Over My Dead Body: Unearthing the Hidden History of America’s Cemeteries,” by Greg Melville (Abrams Press)

It turns out that America’s graveyards are much more than keepers of our bodily remains until the organisms within the soil reclaim everything. Cemeteries tell us about our beliefs, principles, economics and cultural values, says Greg Melville in this fascinating examination of how we treat, and mistreat, our dead.

Given the topic, Melville moves briskly and with a keen eye for connections, trends and the absurd.

He notes, for example that post World War II layouts of suburbs were inspired by the simplicity of design that began decades earlier in cemeteries.

Cemeteries can be much more than collections of burial plots. Green-Wood cemetery in Brooklyn, New York, is famed for its sculptures and the art, artifacts and books also housed at the site, which also hosts exhibits and concerts.

America’s favorite place to scatter cremains? It may be Central Park in New York although the high concentration of calcium in cremains makes it advisable to spread them out widely.

Descendants of the Seneca Indians who lived in the area where Central Park was built had no chance to scatter their relatives’ cremains — the park was built over the village’s graveyards.

Dying is big business in America; Melville writes that the “death industrial complex” generates $20 billion in annual sales.

The book peeks over the horizon at what’s ahead in the dying business, given how many urban cemeteries are full or nearly so, and having trouble maintaining themselves because they lack new income.

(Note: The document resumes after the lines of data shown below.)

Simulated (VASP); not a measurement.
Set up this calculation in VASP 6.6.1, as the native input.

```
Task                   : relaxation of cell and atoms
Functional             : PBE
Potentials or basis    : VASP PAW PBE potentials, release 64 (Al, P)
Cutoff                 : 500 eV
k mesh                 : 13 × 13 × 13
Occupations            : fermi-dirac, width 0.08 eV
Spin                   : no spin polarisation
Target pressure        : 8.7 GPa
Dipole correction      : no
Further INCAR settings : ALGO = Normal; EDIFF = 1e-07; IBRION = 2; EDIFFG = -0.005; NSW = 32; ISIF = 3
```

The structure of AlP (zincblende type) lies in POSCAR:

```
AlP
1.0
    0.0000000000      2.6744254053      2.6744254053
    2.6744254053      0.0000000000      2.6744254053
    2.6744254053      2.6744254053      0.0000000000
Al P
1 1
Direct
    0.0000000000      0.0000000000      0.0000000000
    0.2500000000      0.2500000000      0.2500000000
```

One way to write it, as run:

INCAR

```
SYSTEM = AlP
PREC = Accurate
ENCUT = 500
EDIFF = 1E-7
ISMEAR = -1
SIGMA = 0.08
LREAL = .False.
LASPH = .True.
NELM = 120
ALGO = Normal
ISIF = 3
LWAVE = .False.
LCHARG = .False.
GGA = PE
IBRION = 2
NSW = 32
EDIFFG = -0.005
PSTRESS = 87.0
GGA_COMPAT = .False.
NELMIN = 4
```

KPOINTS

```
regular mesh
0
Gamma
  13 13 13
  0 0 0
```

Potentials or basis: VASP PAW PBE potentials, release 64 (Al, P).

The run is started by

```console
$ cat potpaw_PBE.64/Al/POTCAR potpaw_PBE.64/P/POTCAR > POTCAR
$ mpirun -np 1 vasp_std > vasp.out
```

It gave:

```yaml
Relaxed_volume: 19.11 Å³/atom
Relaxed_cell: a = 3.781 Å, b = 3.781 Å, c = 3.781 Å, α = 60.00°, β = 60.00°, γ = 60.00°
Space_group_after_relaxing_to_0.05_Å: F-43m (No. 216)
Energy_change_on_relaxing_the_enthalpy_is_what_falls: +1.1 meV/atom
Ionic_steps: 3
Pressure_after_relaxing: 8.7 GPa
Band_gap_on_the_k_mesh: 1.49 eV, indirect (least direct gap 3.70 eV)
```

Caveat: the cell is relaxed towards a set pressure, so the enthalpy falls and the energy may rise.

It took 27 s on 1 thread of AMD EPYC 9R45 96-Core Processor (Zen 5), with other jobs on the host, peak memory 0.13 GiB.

The book says the 144,000 cemeteries in the United States collectively take up more room than the entire state of Delaware.

New burial grounds in Philadelphia and Marin County, California, wrap bodies in cloth and bury them without preserving chemicals, metal caskets or concrete burial vaults.

The book’s most powerful sections are those explaining the lengths whites often went to so no Black people would be buried nearby. We shunned early Chinese immigrants also when they died despite their roles in building the transcontinental railroad and western cities. We looted Indian graves and built on top of Indian burial grounds.

Not even in death could Blacks escape segregation. Melville’s book documents how in many states, cemeteries were segregated and remain that way.

In 2021, he writes, the family of a Black deputy sheriff in Louisiana was barred from burying him in a local cemetery because it “enforced an illegal whites-only policy.”

As Melville explains, the Black cemeteries generally remain visibly interior to those established by and for whites. Still, spending forever in an unkempt graveyard remains outwardly better than the fate of the 6 million enslaved in America from when the first ships with human cargo arrived until emancipation. Melville says we only know where “a fraction” of the 6 million are buried.

While the federal government funds maintenance on Confederate soldier burial sites, it allocates no funds for “restore of preserve historically Black cemeteries.” Maryland’s legislature has discussed funding historically Black cemeteries but hasn’t yet taken any action.

Melville has researched, reported and written a powerful book that not only summons us to embrace equitable treatment of all Americans in death but also in life. It’s up to us to remedy the injustices of the past in America’s burial grounds because as Melville reminds us, the “the dead have no voice.”